Communicating with the Family
I live far from a friend who’s caring for his dying father. How can I be supportive from a distance?

Your friend most likely needs to talk about his feelings and frustrations. Listening may be the support he needs the most. Consider offering to call regularly to check in. Ask what time is best to call, as he likely has a schedule that needs to be kept. Also ask how often he’d like you to call. He may be busy, and can only manage one call a week, or he may really need support and want you to call every other day. You can also ask at the end of each call when it’s best to call next, as his needs may vary. By asking, you can be assured that you’re supporting him in a way that works for him.

Many people find it hard to talk about dying and illness and avoid any discussion at all. Take your lead from your friend. Talk about whatever he wants to talk about. Don’t be afraid to ask about his dad’s illness, but also be willing to listen to what else he has to say. It’s good to take a break from the illness and talk about other things.

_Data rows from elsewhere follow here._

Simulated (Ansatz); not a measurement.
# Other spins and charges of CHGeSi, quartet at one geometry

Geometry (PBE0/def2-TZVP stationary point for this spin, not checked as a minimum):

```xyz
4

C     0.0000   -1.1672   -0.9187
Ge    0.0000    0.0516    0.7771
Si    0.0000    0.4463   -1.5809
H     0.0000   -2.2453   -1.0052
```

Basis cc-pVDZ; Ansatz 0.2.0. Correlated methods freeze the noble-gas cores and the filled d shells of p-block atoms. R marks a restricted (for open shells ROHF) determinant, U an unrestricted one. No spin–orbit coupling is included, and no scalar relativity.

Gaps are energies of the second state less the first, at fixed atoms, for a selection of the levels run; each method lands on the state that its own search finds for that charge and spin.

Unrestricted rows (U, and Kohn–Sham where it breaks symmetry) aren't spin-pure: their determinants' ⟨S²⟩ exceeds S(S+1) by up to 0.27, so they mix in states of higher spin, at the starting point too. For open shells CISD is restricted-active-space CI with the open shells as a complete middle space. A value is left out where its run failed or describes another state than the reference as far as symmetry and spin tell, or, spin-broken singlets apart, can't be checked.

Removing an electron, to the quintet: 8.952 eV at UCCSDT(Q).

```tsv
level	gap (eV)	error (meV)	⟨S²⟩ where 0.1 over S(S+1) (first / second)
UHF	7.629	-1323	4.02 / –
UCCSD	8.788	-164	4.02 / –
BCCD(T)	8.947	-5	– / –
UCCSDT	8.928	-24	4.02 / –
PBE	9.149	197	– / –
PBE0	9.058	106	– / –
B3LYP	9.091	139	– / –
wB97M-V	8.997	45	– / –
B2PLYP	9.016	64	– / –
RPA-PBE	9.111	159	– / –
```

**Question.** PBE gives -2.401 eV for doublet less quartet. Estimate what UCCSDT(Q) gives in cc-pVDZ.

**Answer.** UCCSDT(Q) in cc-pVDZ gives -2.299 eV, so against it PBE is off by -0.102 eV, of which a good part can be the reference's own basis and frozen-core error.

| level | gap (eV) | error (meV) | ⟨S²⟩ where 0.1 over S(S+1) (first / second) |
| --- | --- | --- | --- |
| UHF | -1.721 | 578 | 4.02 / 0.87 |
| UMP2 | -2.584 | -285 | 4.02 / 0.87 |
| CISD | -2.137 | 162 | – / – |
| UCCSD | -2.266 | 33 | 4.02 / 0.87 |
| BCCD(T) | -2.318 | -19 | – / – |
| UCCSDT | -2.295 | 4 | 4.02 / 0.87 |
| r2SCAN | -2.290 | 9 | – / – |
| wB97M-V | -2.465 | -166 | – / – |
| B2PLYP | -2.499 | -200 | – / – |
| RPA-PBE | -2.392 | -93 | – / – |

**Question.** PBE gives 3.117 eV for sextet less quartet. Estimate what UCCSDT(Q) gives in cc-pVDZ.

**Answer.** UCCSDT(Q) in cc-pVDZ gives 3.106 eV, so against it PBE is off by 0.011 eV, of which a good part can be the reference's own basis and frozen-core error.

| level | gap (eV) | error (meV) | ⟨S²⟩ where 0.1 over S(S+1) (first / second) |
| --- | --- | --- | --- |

If you feel you want to "do something," even if you can’t be there physically, ask your friend what he needs and what you can do. You may be surprised by what he says. You may be surprised also by what you can do even from a distance. Offer something small to start. You may ask if his dad has a favorite treat or flowers you can have sent to their home. You can write letters or emails or send a small scrapbook based on shared times and memories. These things don’t take much time, but they show you’re thinking of them, which can give much comfort.

The important thing to remember is that your friend is still the person he’s always been, even in these difficult times. Keep the lines of communication open, and if you have questions, don’t be afraid to ask.